Modernization can signal an "out with the old, in with the new" technology strategy to enterprise teams. However, taking enterprise technology and throwing it into a crucible to create something new may not achieve the business results teams are seeking. Not everything new can perform certain tasks as effectively as some older systems and code can.
Marianne Bellotti, author of Kill It With Fire, says in helping technology teams navigate modernization projects, she's learned that many of the challenges these projects face are organizational or related to the people involved, not technological challenges. With a deep cultural understanding and nuanced approach, enterprises can define what modernization looks like for their business and meet the needs of their current and future customers.
Understanding Culture Can Smooth Out the Process
A social science background ended up being critical to Bellotti’s technical career. In her first anthropology class, her professor said, "This is the most important thing you will learn in this class: love, sex, and marriage have nothing to do with one another."
The students giggled, but Bellotti says the professor's point was that "culture is a set of associations between concepts.” Bellotti continues, "While the concepts can be somewhat universal, the associations between them are not. Part of education in anthropology is learning how to see that complex pattern of abstractions and understand how various cultures will arrange them differently." Just like mainframers, she explains, "in your own culture, the concepts and associations may feel intuitive and natural, but it’s easy to make assumptions and then be caught by surprise when reality reveals an unexpected outcome."
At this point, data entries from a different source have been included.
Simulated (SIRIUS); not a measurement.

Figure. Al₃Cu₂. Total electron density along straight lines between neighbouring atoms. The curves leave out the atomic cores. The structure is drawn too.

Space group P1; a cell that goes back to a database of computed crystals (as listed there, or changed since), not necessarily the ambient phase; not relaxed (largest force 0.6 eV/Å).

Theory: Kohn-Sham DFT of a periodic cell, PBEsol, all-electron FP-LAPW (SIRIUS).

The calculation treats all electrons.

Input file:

Bellotti comes into most modernization projects as an outsider, which usually means people working on the project are reluctant to talk to her because they fear “the truth of what's going on with the system will make them look incapable or get them fired," she says. However, Bellotti's training in anthropology gave her a distinct advantage. "In our society, we associate men with technology, women with caring," she points out. "Early in my career when I had no real track record to establish legitimacy, I would social engineer this as much as possible. I would wear a suit to a meeting with engineers to encourage them to assume I was not technical. I would even do my makeup to play up an innocent, wide-eyed, non-threatening look."
According to Bellotti, "A lot of anthropology is focused on how people use cultural associations to communicate with each other. Technical projects — even ones that are not modernization efforts per se — live or die on the strength and flexibility of their communication channels. Being able to use not just the spoken language, but also the language of symbols to win people over and move things forward is invaluable." She explains, "Often I would get more information out of people faster simply because they would forget that I was technical. I would get access to facilities and data stores where others got turned down because people saw me more as a helper than as a rival."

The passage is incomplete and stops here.